Diaspora unfolds from a single image: a woman, Maltese dancer Rochelle Gatt, stands facing forward, surrounded by figures curled motionless on the floor. A female voice says:

'Mehrba. I am me. This is I. Born a child, a daughter, a son, a sister, a brother, a wife, a mother, a father. The other: who are you? What species are you? It's often the way we look at someone that imprisons them, with our ignorance, our prejudices, our plain indifference... and it is also the way we look at them that will set them free.'

 

The stage falls dark, and morphs into a dozen toppling tableaus of journeying, seeking, falling in love, struggling, persisting. Under soft lighting dancers enter slowly from upstage left with a repetitious two steps forward, one back, as Renzo Spiteri's eerie soundscape escalates. Breakaway solos of complex puzzlework-quickly moving heads against the slow repetition of torsos-evoke visions of eternal clockwork against human endeavor. The frantic action comes to rest in a moment of togetherness: dancers standing in a chain of support, hands on one another's shoulders.

Now, two trios circulate, polarizing the space. Along the path the dancers seem to be urging one another to climb higher or farther into the beyond. Swirling music propels their striving. One fine detail of this venturing is a dancer taking three steps up into the air supported by seemingly only air itself; she gives him her leg, her back and her hand, while he leans into nothing, an assent into the sky.

The trios dissolve, and at once are bathed in colour. Slowly, hands clasp shoulders again, as the group forms a chain, looking out, a portrait of solidarity. Moving images are a backdrop. Suddenly we are immersed in the Mediterranean Sea amidst contrasting sounds of waves above and below the water's surface. We feel the quiet and dangerous expanse. How many refugees have sensed this uncertainty for days on end?

Plucked strings interrupt the osmosis: a pizzicato begins. This cheeky, flirty, deconstructed Maltese folk tune brings the women forward. In a brilliant display of musicality and choreographic craftsmanship, femininity, swinging hips, quick-stepping feet and sharp-shifting gestures of emotion, we see facial expressions of humour, frustration, power and irony in rapid succession. Next, men are tumbling onstage, full of bravado and attention-seeking antics. Eventually three (traditional, of course) couples form: man and woman leaning into each other in a counter-balance of suspended relief.

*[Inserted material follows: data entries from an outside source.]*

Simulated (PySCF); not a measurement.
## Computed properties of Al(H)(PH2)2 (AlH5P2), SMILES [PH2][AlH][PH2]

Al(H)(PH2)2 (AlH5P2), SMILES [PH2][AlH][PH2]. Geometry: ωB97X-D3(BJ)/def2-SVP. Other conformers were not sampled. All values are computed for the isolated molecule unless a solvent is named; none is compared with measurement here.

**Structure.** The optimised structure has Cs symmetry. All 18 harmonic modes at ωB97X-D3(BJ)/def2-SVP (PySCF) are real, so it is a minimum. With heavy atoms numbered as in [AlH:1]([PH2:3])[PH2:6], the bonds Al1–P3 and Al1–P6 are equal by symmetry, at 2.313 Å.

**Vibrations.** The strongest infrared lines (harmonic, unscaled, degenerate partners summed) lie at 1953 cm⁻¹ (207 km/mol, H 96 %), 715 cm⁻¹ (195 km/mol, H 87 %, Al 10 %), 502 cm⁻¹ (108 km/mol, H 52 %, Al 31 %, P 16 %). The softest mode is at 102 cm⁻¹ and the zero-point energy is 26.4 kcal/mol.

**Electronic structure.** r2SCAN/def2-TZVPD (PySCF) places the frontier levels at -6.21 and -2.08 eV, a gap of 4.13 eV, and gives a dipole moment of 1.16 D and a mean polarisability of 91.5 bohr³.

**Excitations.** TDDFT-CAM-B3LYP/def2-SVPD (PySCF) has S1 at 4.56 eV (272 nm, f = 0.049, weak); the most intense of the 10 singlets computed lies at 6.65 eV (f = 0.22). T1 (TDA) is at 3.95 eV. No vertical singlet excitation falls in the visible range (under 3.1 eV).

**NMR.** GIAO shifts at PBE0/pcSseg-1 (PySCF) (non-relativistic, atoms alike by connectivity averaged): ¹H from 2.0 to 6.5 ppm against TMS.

In a particularly touching series of duets, the 'newly married' couples start a headlong run counter-clockwise, on a race toward survival, success, into the future. With the unrelenting focus and commitment of a lover-stroke-Sargent major, Italian dancer Stefania Catarinella, lifts, urges and propels her male counterpart forward and upwards, between bouts of exhaustive running. How many couples have and will make their way through the world in a similar manner?

Spectacles of surviving, of laboring, of proving, of helping, and of failing unfold before us. Choreography charged with physicality so unrelenting that dancers sweat through two costumes during the hour-long marathon, is a testament to the difficulty and importance of togetherness in 2017; and at the same time, it's a living history of efforts taken to produce dance under limited circumstances. The revelation that this work evolved in just three short weeks speaks to the skill of the director and points also to the ongoing arid climate of artistic funding. It also goes some way toward explaining why, in parts, we feel that the material still needs time to settle into the dancers' bodies. This might justify my comment on the dramaturgy of the overall show, which could still use some tweaking and tightening. But these are minor points in an otherwise overwhelmingly moving work that drenches the viewer like an emotional tidal wave, leaving us charged, uplifted, and with hearts thrown open.

The final image sticks with me: that of Rochelle Gatt again standing and looking forward, bodies curled around her feet undetermined. Her fingers touch as though she is contemplating the texture of soil, or sand. We hear these words again: 'It's often the way we look at someone that imprisons them, with our ignorance, our prejudices, our plain indifference... and it is also the way we look at them that will set them free.' The urgency of this message, the strength, tenderness, and sincerity of the dancing, and the overwhelming significance of its theme, strike a deep chord. As Europe looks toward Valletta in 2018, and considers how foreigners and new ideas are welcomed, Diaspora is a heartening voice in this dialogue. The performance is a resounding achievement for Maltese dance.

 

Diaspora was commissioned for the EU presidency and toured to Athens, Greece in June. Look out for its next performance in Malta, to be announced.